Críticas:
'To read this magnificent biography of Leonardo da Vinci is to take a tour through the life and works of one of the most extraordinary human beings of all time in the company of the most engaging, informed, and insightful guide imaginable. Walter Isaacson is at once a true scholar and a spellbinding writer. And what a wealth of lessons there are to be learned in these pages' -- David McCullough 'extremely accomplished and fluent biography of the ultimate Renaissance Man...While Isaacson gives full measure to the grandeur of Leonardo's project, he also deftly describes the human beneath the superhuman' * Culture Magazine, The Sunday Times * 'lavish, loving biography of the great Renaissance polymath...this sumptuous, elegantly written and diligently produced offering that perfectly catches the contradictions of the man...[a] splendid work that provides an illuminating guide to the output of one of the last millenium's greatest minds' * The Observer * 'In Isaacson, Leonardo gets the biographer he deserves - an author capable of comprehending his often frenetic, frequently weird quest to understand. This is not just a joyful book; it's also a joy to behold...Isaacson deserves immense praise for this very human portrait of a genius' * The Times *
Contraportada:
Based on thousands of pages from Leonardo's astonishing notebooks and new discoveries about his life and work, Walter Isaacson weaves a narrative that connects his art to his science. He shows how Leonardo's genius was based on skills we can improve in ourselves, such as passionate curiosity, careful observation, and an imagination so playful that it flirted with fantasy.

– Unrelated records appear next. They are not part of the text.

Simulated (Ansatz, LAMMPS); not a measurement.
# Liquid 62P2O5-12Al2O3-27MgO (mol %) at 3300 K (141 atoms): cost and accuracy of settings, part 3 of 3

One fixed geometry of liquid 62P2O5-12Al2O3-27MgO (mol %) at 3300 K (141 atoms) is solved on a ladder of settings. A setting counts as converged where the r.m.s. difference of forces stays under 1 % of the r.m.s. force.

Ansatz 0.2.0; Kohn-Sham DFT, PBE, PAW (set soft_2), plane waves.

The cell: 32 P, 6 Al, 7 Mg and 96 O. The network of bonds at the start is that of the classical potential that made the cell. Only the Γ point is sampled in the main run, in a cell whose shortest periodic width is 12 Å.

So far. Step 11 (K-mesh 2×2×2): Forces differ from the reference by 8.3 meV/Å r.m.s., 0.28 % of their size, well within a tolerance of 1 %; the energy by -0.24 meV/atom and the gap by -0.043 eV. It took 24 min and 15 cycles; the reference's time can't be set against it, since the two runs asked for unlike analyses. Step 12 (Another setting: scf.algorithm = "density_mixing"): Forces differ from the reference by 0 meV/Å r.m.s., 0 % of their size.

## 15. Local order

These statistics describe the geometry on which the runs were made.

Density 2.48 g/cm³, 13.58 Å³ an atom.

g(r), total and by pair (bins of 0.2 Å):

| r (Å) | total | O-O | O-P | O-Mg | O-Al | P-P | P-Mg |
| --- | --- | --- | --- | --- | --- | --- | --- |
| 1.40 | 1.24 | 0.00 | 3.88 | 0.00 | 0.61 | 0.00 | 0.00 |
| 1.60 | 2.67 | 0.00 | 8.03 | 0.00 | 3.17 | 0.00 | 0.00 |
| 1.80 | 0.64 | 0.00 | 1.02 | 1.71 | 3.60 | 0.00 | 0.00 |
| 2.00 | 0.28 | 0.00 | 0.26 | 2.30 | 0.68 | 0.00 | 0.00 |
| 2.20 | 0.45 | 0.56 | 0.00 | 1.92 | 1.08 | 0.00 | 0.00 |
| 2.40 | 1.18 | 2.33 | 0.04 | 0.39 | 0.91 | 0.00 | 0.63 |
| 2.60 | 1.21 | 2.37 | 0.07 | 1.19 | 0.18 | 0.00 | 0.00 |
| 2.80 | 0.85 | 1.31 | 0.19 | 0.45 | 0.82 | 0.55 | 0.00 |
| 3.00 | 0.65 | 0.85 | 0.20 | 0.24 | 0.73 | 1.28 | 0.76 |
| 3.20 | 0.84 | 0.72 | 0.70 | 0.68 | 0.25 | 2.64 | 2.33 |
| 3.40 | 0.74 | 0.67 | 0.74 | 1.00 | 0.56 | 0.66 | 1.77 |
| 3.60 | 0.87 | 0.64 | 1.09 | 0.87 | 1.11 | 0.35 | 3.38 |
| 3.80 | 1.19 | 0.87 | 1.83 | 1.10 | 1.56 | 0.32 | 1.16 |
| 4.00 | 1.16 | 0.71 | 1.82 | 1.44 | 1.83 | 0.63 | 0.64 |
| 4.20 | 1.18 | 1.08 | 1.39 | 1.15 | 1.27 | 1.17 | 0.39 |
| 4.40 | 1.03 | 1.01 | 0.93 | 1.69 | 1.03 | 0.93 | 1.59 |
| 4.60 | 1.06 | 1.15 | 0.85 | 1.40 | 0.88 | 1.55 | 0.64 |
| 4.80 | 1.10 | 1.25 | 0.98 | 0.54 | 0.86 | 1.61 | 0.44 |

He produced the two most famous paintings in history, The Last Supperand the Mona Lisa. But in his own mind, he was just as much a man of science and technology. With a passion that sometimes became obsessive, he pursued innovative studies of anatomy, fossils, birds, the heart, flying machines, botany, geology, and weaponry. His ability to stand at the crossroads of the humanities and the sciences, made iconic by his drawing of Vitruvian Man, made him history's most creative genius.
His creativity, like that of other great innovators, came from having wide-ranging passions. He peeled flesh off the faces of cadavers, drew the muscles that move the lips, and then painted history's most memorable smile. He explored the math of optics, showed how light rays strike the cornea, and produced illusions of changing perspectives in The Last Supper. Isaacson also describes how Leonardo's lifelong enthusiasm for staging theatrical productions informed his paintings and inventions.
Leonardo's delight at combining diverse passions remains the ultimate recipe for creativity. So, too, does his ease at being a bit of a misfit: illegitimate, gay, vegetarian, left-handed, easily distracted, and at times heretical. His life should remind us of the importance of instilling, both in ourselves and our children, not just received knowledge but a willingness to question it-to be imaginative and, like talented misfits and rebels in any era, to think different.